Announcement of result 

3.15 The chair of a general meeting must announce the outcome of each vote and that outcome must be recorded in the minutes of the meeting.

Proxy voting not permitted 

3.16 Voting by proxy is not permitted.

Matters decided at general meeting by ordinary resolution 

3.17 A matter to be decided at a general meeting must be decided by ordinary resolution unless the matter is required by the Act or these Bylaws to be decided by special resolution or by another resolution having a higher voting threshold than the threshold for an ordinary resolution.


Part 4 – Directors 

Number of directors on Board 

4.1 The Society must have no fewer than 5 and no more than 11 directors.

Resident in B.C.

4.2 Directors will be normally resident in B.C.

Election or appointment of directors 

4.3  (a) At each annual general meeting, the voting members entitled to vote for the election or appointment of directors must elect or appoint those members of the Board whose staggered terms expire as follows:

(i) The President and Secretary will be elected for two year terms. The Vice President and Treasurer will be elected for a one year term in 2018, and for two year terms in subsequent years beginning in 2019. 

(ii) The Directors at Large will be divided into two approximately equal groups (Group 1 and Group 2). Group 1 directors will each serve two year terms beginning in 2018. Group 2 directors will serve one year terms in 2018, and two year terms beginning in 2019 and in subsequent years. 

(b) Separate elections must be held for each office to be filled.

(c) An election may be by acclamation otherwise it must be by ballot.

Directors may fill casual vacancy on Board 

4.4 The Board may, at any time, appoint a member as a director to fill a vacancy that arises on the Board as a result of the resignation, death or incapacity of a director during the director’s term of office. 

Term of appointment of director filling casual vacancy 

4.5 A director appointed by the Board to fill a vacancy ceases to be a director at the end of the unexpired portion of the term of office of the individual whose departure from office created the vacancy.

Removal of a director

4.6 The members may, by special resolution, remove a director, before the expiration of his or her term of office, and may elect a successor to complete the term of office.

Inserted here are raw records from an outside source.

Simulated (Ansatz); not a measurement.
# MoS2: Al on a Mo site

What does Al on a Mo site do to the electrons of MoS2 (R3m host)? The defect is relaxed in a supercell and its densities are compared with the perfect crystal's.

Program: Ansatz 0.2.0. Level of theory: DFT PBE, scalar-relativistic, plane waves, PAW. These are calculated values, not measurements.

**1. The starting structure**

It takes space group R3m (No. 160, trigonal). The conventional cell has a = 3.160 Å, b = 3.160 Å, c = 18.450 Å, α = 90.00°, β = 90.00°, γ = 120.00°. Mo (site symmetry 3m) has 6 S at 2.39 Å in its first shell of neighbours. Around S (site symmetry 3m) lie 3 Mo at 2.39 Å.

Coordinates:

Part 5 – Directors’ Meetings 

Calling directors’ meeting 

5.1 A directors’ meeting may be called by the president or by any 2 other directors.

Notice of directors’ meeting 

5.2 At least 2 days’ notice of a directors’ meeting must be given unless all the directors agree to a shorter notice period.

Proceedings valid despite omission to give notice 

5.3 The accidental omission to give notice of a directors’ meeting to a director, or the non-receipt of a notice by a director, does not invalidate proceedings at the meeting. 

Conduct of directors’ meetings 

5.4 The directors may regulate their meetings and proceedings as they think fit.

Quorum of directors 

5.5 The quorum for the transaction of business at a directors’ meeting is a majority of the directors.

Resolution in writing

5.6 A resolution in writing, signed by a majority of the directors and placed with the minutes of the directors, is as valid and effective as if regularly passed at a meeting of directors.


Part 6 – Board Positions 

Election or appointment to Board positions 

6.1 (a) Directors must be elected or appointed to the following Board positions, and a director, other than the president, may hold more than one position:

(i) president; 

(ii) vice-president; 

(iii) secretary; 

(iv) treasurer. 

(b) Separate elections must be held for each position.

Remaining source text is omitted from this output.